Heating and cooling manufacturer Mitsubishi has embarked on a campaign to highlight ways to save energy through increased use of heat pump technology. Mitsubishi Green Gateway manager Martin Fahey explains.
Renewables: Progression in the recession
We need to reduce the energy we use in our built environment if we are to reach the government's targets for emissions reductions. This is not an easy message to sell as we battle through a recession.

But companies can reduce their carbon footprint if they analyse where they use energy. And this
is where the heat pump can play a crucial role in reducing costs and emissions.

Sustainable method

The technological advances in heat pumps in the past five years mean they now present a viable and sustainable method of heating and cooling - certainly when compared with traditional, carbon-based methods.

Most people now accept the efficiency of ground source heat pumps (GSHP) and this is
underlined by a year-long trial at Mitsubishi's office in Hatfield, Herfordshire.

According to Mitsubishi, the trials show that a GSHP system is more than 500% more efficient at heating a building than a commercial boiler, and more than 300% better at heating and cooling than a typical chiller/boiler combination. This efficiency, it says, translates directly to lower fuel bills.

The tests monitored a GSHP condenser providing heating and cooling, through four ducted indoor units, to a 150m2 open-plan office with a predominantly south-west facing aspect.

This system was compared with an efficient modern boiler - with a coefficient of performance of 0.95 - and a chiller system that has passed the Enhanced Capital Allowance (ECA) scheme
requirements.

Mitsubishi also says it found that an air source heat pump
variable refrigerant flow (VRF) system also surpasses traditional methods in terms of efficiency. When you add the latest technologies, such as heat pump systems that can provide a building's hot water supply, then the savings can be substantial.

Fuel bills

Systems such as Mitsubishi's PWFY, tap into unused energy within VRF air conditioning to offer the building's owners free hot water, thereby removing the need for separate boilers and water heaters. This helps cut fuel bills.

This ability to allow businesses to replace the traditional ways of heating and cooling our buildings is another way that a modern VRF heat pump system can help reduce bills, and aid a reduction in carbon footprints.

I am sure we have all been in buildings where the radiators are belting out heat, while an air conditioning is merrily cooling the room from above.

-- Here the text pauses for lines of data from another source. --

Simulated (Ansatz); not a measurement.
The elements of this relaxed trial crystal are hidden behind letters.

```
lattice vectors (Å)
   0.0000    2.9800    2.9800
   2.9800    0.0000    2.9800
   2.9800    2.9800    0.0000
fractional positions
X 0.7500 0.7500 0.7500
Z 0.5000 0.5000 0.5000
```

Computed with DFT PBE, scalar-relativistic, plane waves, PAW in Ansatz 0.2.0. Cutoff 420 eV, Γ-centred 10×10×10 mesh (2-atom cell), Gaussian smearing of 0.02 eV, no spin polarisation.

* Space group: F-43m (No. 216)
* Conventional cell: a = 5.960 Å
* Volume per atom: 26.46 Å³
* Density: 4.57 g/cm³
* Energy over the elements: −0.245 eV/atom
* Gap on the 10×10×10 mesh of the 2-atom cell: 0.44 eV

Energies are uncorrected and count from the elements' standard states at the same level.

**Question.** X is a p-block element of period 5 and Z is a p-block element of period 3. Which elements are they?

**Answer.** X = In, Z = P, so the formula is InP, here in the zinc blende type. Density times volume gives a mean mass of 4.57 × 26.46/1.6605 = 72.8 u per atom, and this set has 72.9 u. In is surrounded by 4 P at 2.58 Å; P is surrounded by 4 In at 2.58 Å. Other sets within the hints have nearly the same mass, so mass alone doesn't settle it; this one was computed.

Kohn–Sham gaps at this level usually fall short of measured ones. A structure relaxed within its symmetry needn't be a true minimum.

Better controls and a more vigorous management regime in these buildings will help. Replacing old systems with VRF air conditioning can provide heating and cooling. This offsets the energy used to heat one part of the building with energy needed to cool another, and is a much better way of reducing consumption. It also delivers more control and flexibility for the occupants.
Outdoor air source units

Financial incentive

There are still a few out there who have failed to grasp that air conditioning systems now offer heating as well as cooling. But with many modern VRF systems qualifying for the ECA scheme, there is a real financial incentive for those that have understood the situation.

The ECA scheme allows businesses to offset the capital outlay for the installation of approved equipment against their annual tax bill. This can help justify the initial expenditure and significantly decrease the payback period.

The final area where renewable heat pump technology can help hard-pressed businesses is in replacing old air-conditioning systems. There are thousands of systems that are five, ten years or more old - and these use R22 refrigerant.

This has been phased out and the majority of modern systems now use the more ozone-friendly R410A

At the end of 2009, you will not be able to source new, virgin R22 gas.
so, if you have an old system, you may face serious problems when its time for maintenance. Systems exist that can replace the old air conditioning with modern units, while keeping in place all the old copper piping and, potentially, even the wiring.

These significantly reduce the upheaval of replacement and mean that a system can be upgraded in days rather than weeks.

Few businesses are looking to spend money needlessly in the current climate, but there is a strong case for replacing or upgrading your heating and cooling systems to reduce your monthly outgoings.

Modern life

With the ECA scheme, businesses have a real financial incentive.
Air-conditioning manufacturers have responded by developing heat pump technologies that deliver the internal environmental control that modern life demands, in a sustainable and viable way.